Human backpacks and full-frontal nudity: why Rick Owens is master of the catwalk stunt. Zoolander script or performance art? How to interpret the glam goth’s fashion week theatrics.
By Hannah Marriott
How does a cult designer win effusive praise from the world’s snootiest critics and coverage on the front of the Daily Mail website at the same time? Welcome to the world of fashion’s pre-eminent haute goth, Rick Owens, master of the access-all-areas catwalk stunt.
Forget the intricate tulle and embroidery presented by storied fashion houses this week in Paris. Last night, Owens stole the season – again – by sending models down the runway wearing flesh-and-blood accessories, with models carrying each other as human backpacks – or as living knapsacks, swung out to the front in the paranoid tourist position.
It was quite Leigh Bowery and, according to critics in the room, felt “moving,” “disquieting” and “impressive”. It was also “a tribute to female strength” that “suggested the physical labours of pregnancy”.
Away from the high-mindedness of the fashion world, the rest of the media has found the show sufficiently ridiculous to cover it extensively with some fairly genius headlines. The Daily Mail went with: “Does my bum look big on her?” Jezebel’s was “Here Are Some Models 69ing On the Runway at Rick Owens”.
Jezebel’s analysis doesn’t feel too bawdy given that Owens’s last big catwalk caper involved male full-frontal nudity – models wore outfits with crotch holes cut out – and precipitated a media furore. But while the mainstream press was giggling, critics celebrated the show’s brave take on the themes of “compression” and “pressure built up in silent vessels filled with energy”.

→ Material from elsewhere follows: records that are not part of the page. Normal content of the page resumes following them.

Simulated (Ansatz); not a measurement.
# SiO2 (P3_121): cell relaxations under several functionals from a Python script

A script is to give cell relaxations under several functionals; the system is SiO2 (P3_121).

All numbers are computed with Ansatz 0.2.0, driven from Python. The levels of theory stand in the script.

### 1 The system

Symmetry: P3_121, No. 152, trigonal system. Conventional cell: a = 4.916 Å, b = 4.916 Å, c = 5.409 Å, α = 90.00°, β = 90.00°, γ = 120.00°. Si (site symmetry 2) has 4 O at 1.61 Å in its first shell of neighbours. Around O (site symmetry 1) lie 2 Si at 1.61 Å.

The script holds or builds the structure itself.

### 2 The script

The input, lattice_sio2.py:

Owens’s presentations are fast becoming the most talked about of the season, winning plaudits from fashion industry peers as well as blanket media coverage. In 2013, he commissioned a refreshingly muscular and ethnically diverse step dance team to stomp, scream and shout while presenting his collection on the catwalk (and this was before #squadgoals had even been invented).
There was a right to-do at his show last season, too, though for once he hadn’t intended it: one model went rogue, unfurling a tatty paper sign that said “Please Kill Angela Merkel – Not.” Backstage, Owens lived up to his nickname as the prince of darkness and punched the model in question. The designer later explained: “I thought ‘Hey, this is my spotlight, and you fucked it up’… I don’t mind drama, but I don’t like death threats.”
As for the clothes? Owens’s signature silhouette is monastic and apocalyptic – think one part Mos Eisley cantina, one part Westeros. Though he is not the kind of designer who aims to set trends season by season, he has a clear influence for other designers, not least on Kanye West’s burgeoning fashion career. But right now, beyond the dedicated shoppers who adore him, it’s all about those shows, which offer all the lols of the Zoolander script – or all the ingenuity of the Turner prize – depending where you’re sitting when you look at them.